Petitioner's remaining contentions do not require extended discussion. Assuming without deciding that petitioner was persuasive in arguing that the ZBA violated the Open Meetings Law (see Public Officers Law art 7) in the leadup to issuing its 2017 interpretation, petitioner has not demonstrated "good cause warranting the exercise of our discretionary power to invalidate the ZBA's determination" (Matter of Oakwood Prop. Mgt., LLC v Town of Brunswick, 103 AD3d 1067, 1070 , lv denied 21 NY3d 853 ). Lastly, the chair of the ZBA was not disqualified from participating in rendering that interpretation due to the fact that he performed logging and plowing work on the project property that predated the proposed project by decades and had no connection to the project itself (see Matter of Heustis v Town of Ticonderoga Planning Bd., 11 AD3d 868, 869-870 ). Petitioner's remaining contentions have been examined and found to lack merit.
Garry, P.J., Egan Jr., Aarons and Rumsey, JJ., concur.

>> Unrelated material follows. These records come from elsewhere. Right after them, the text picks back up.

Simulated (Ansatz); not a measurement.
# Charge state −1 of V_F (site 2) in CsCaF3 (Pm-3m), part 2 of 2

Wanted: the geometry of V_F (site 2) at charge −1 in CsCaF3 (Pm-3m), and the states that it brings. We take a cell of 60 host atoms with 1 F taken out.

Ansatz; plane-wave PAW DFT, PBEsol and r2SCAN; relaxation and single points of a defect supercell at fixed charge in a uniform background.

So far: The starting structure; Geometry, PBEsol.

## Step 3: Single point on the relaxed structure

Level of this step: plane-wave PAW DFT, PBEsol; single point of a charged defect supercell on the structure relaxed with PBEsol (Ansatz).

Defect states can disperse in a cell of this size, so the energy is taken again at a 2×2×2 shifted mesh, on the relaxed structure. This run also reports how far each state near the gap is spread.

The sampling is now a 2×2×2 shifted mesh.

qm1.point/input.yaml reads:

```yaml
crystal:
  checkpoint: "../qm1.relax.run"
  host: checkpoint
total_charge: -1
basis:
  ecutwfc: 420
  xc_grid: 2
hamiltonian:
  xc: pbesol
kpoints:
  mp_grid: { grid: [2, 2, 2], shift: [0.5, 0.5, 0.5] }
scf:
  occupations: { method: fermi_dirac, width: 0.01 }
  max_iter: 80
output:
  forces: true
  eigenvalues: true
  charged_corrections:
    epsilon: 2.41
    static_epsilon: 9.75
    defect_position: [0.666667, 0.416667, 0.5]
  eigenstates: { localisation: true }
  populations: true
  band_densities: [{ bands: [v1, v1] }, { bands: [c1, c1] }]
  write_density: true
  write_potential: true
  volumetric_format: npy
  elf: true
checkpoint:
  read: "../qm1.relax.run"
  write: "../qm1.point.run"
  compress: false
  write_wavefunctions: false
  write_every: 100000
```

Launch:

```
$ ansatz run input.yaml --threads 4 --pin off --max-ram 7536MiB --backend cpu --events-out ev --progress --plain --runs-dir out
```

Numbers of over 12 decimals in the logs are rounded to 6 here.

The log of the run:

ORDERED that the judgments are affirmed, without costs.Footnotes
Footnote 1: Crossroads' appeal from the final judgment in proceeding No. 1 brings up for review the earlier order denying its motion to dismiss (see Matter of Saratoga Lake Protection & Improvement Dist. v Department of Pub. Works of City of Saratoga Springs, 46 AD3d 979, 981 n 1 , lv denied 10 NY3d 706 ).